0
votes

Could anyone possibly advise me on how I can check the results of my data load from S3 to Snowflake.

The load process is batch oriented where I drop files to a S3 bucket from where in Snowflake, we ingest the data into permanent tables by querying stages that read from the files.

Once the data from a file is processed the file needs to be moved to an archive folder.

I'm struggling with how I can complete the last step?

I see a few options in mind but not sure how good they are option 1 - an external function in Snowflake that will raise an event in AWS that will trigger a lambda function to move the file. I think it's a bit flaky

option 2 - write load results into an audit table in Snowflake then then from aws poll this table and move all files listed in it as processed to the archive - might work, but a bit old school, also not real time so will require extra querying on Snowflake side to prevent duplicates

option 3 - write a file straight to the stage and archive folders and delete it from Snowflake using delete option of the load command - not ideal and a bit workaround-ish.
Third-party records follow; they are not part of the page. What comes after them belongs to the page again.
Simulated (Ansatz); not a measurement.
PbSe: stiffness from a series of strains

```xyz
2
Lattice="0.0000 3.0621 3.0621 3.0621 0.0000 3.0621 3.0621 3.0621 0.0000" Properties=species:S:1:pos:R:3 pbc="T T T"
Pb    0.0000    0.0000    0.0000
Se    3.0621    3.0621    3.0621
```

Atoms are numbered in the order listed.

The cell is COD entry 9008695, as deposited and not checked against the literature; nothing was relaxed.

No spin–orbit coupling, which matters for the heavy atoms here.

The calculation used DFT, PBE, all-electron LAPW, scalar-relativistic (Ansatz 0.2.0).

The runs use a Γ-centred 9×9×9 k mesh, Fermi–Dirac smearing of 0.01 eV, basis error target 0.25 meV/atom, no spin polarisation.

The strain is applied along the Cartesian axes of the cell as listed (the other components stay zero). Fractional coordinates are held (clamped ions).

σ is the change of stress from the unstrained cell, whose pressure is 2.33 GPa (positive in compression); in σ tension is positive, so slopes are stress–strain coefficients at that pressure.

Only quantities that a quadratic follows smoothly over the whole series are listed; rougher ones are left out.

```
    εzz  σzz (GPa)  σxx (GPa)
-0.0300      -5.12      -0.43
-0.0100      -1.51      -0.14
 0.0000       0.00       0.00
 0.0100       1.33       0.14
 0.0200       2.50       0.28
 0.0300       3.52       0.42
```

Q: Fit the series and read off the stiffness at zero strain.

Many thanks in advance. I guess no need to tell that I'm a newby for Snowflake :-)

2

2 Answers

0
votes

All of those options are viable, actually. Just depends on your preference. One note, though, on option 2. You do not need to create an audit table. You can get to a load history of a specific table or tables directly in Snowflake. https://docs.snowflake.com/en/sql-reference/functions/copy_history.html

0
votes

This is how I did it in one of my recent migrations. By the way I did not understand the need to write the file in S3. You can write directly to an internal stage which is much more safe and secure. Snowflake automatically encrypts data in S3. If you copy file to S3(I am assuming you are using external stage), you will be responsible to keep it secure. Any way, how I incorporated the archive process in my migration is as below.

I used Python for generating a CSV dump from SQLSERVER using BCP on a linux server. The python framework then splits the file and compresses it using the LINUX SPLIT and GZIP commands. Post that, it does a 'PUT' to the snowflake internal stage. I check the output of the PUT and if it is a success, I move the file to an archive folder on LINUX. We have a batch program which runs weekly to cleanup the archive folder.